The problem with day rates, hourly rates, even “package” rates that have been calculated according to the time it will take … is that they’re focusing on how long it will take to do a job.
In practice, WHAT you’re able to do is far more important than HOW.
Plus, when you’re charging according to your time, you will always be constrained by the number of hours available to you … meaning you’re always going to be sacrificing either time, or money.
So, how do you charge based on your value?
Well, there isn’t a one-stop answer for that one, and our signature programmes are geared to helping people work out how to do exactly that.
But as a starting point, here are a couple of distinctions that have made people a LOT of money….
Pricing strategy based on you vs pricing based on your solution
What is the most important consideration when you’re buying a service, or a product?
Put yourself in your clients’ shoes. In fact, better yet, put yourself in your own shoes on an occasion that you ARE the client….
Let’s say you’re doing some home improvements, and you need to make a few small holes in a wall, in order to hang a shelf.
You go to your local hardware store, and they present you with two options: an electric drill, or a hammer.
I suspect you won’t think too long about it….
Sure, the hammer will enable you to make holes – but probably not the kind of holes you need in order to hang your shelf properly. Making holes with that hammer is in fact probably going to just make far more of a mess.
The drill, on the other hand, serves your purpose exactly. You’ll be able to create a neat hole to the exact size, and in the exact location, that you need.
So you choose the drill. But … you haven’t chosen the drill based on price. You haven’t even chosen the drill based on it’s branding, or the speed with which it will achieve your end goal.
You’ve chosen the drill because it provides the EXACT SOLUTION to your problem.
No other consideration is really necessary.
So flip that analogy to fit your service-based model, and you realise that it’s the solution you are able to provide that is the critical factor, so that is what you need to focus on.
It doesn’t matter how long it takes you, it doesn’t matter where or when you learned to do it … offer a clear solution to their problem and THAT becomes the “decision trigger”. It’s all about the VALUE of what your solution is able to offer your client.
So how do you reflect that value in your pricing?
Or more to the point … how do your customers define that value?
Well this is the other important thing to remember … different people value things differently.
If you were considering learning the guitar, would you buy the most expensive, top of the range guitar to get started with? Or would you buy a cheaper, perhaps second-hand one … to test it out and see if you actually like it, or indeed, are any good at it?
For many people, it would be the latter.
On the other hand, if you’re a professional guitarist looking for a new guitar, are you likely to go for a cheap bottom-of-the-range guitar, or a higher cost but higher spec model? More likely the latter.
Which only goes to show that every customer defines value differently.
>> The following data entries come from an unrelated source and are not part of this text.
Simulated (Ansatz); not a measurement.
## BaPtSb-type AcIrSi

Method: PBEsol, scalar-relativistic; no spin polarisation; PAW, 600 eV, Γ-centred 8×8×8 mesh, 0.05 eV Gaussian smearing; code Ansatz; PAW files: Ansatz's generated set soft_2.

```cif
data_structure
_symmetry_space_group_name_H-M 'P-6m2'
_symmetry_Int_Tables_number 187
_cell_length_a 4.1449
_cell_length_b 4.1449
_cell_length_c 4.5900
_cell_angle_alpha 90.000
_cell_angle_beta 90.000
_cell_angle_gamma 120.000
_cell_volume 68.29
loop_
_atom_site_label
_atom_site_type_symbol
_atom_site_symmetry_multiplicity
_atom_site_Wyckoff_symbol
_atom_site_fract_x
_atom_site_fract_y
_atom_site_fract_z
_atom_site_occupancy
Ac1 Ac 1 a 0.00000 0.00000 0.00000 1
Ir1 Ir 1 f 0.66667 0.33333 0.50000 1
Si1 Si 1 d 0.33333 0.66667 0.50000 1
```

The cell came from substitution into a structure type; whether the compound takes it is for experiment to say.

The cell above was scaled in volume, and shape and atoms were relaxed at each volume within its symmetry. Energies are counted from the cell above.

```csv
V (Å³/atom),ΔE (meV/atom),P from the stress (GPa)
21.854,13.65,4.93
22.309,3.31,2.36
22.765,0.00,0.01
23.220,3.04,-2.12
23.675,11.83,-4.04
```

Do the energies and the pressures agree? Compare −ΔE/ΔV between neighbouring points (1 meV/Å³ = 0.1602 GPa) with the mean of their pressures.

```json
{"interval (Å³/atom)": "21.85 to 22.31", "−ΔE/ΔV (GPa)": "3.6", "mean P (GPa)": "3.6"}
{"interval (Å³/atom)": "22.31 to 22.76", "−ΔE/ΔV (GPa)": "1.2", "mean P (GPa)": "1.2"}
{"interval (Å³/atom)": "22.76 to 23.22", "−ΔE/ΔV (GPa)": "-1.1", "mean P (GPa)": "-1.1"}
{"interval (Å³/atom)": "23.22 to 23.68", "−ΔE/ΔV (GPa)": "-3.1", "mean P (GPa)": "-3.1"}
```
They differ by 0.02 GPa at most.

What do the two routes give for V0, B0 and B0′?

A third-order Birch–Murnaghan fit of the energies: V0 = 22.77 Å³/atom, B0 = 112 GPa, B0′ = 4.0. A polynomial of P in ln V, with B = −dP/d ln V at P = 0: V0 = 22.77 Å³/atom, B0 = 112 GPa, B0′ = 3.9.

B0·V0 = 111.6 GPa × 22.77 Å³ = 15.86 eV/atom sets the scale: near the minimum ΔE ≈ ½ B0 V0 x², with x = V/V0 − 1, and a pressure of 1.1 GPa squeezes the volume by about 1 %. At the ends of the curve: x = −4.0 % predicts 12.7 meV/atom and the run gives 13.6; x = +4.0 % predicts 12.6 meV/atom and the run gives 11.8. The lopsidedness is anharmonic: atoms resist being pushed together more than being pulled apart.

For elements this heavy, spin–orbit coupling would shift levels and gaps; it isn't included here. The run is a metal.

Value all comes down to the specific need, or problem, of each individual client. And the top-of-the-range and bottom-of-the-range models are never going to present the same value to the same person. Yet they will always both have their market.
So again, when setting your own prices you don’t need to be adapting your service, or your prices, to suit the client … you need to be finding the client to suit your service. Because to that client, your price isn’t the consideration – your service is.
So – focus on the SOLUTION you’re able to offer, and target the clients who NEED that perfect solution, and your focus has already started to switch to the VALUE you’re able to offer, and away from the TIME it will take you to do so.
Interested in knowing more?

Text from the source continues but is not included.